I talked about this on the show today a little bit – here’s the long version of the story, in text format so all the search engines can pick it up.
This is the story of how I almost beat up a tired, sociopath, middle-aged Tyler businessman this afternoon.
I’m referring, of course, to my landlord, Bert Powell. The whole verbal altercation started simply enough. The man, over the last year has stolen, by his own admission, around 3-5 campaign signs from either public property areas or from my house directly. Shortly after I left for work, he showed up at my apartment, and began berating my wife for an old bowl of rice I had poured out the window (we don’t have a garbage disposal), and the campaign sign I had placed in the window of our bedroom. She repeatedly asked him to stop yelling, and that he couldn’t come in, she was becoming upset, and the baby was kicking inside her. After about ten or fifteen minutes of her being verbally assaulted by Bert Powell, he then left.
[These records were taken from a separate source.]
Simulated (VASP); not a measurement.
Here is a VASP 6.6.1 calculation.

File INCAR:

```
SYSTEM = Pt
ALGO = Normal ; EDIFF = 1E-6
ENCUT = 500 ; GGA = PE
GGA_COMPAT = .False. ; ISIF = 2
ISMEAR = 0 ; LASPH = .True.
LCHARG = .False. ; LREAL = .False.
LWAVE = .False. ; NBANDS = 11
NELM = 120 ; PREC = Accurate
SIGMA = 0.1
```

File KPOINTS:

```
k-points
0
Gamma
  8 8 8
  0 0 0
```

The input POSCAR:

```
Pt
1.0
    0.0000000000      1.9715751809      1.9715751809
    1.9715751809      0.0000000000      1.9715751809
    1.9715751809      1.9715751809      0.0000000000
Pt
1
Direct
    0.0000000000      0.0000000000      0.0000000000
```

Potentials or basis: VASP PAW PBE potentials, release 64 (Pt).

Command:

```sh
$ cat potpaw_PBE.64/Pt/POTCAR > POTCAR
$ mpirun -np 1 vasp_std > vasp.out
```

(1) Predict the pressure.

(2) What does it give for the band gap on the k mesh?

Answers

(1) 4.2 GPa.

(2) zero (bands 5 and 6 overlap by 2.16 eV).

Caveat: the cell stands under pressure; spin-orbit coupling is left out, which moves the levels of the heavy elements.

She called me up shaken and asking me to come home, relaying part of the story, mostly that he yelled at her, and that he had upset her. I told her I’d stop by his office, and then come home.
My office, Bert’s office, and my apartment are all within a tenth of a mile from one another. I dropped by the office, and the hapless maintainence man was there, but of course, no Bert.
Whenever Bert sets an appointment, there’s about a fifty/fifty shot he’ll be there. It depends on whether you need something from him or he needs something from you. He hired me a few months ago to do some programming work for him. I put together a simple ticket management program for his maintainence crew. Whenever it came time to talk deployment and pay the bill, of course, he would return no phone calls or emails nor show up for meetings.
I digress. I apologized for laying into the maintainence man, but he said he understood why I was upset, and that he would relay the message. I don’t trust that method of getting to Bert, as it has usually failed me in the past, but I let it go and was prepared to go home and console my wife.
On my way out of the car, I decided to be charitable and to remove some stray pieces of the rice I had tossed out the window the night before. There, I spotted Bert talking to some neighbors.
A fence seperated us, and he approached the fence starting in on me, “Mr. Hopkins, I have some things you need to do….”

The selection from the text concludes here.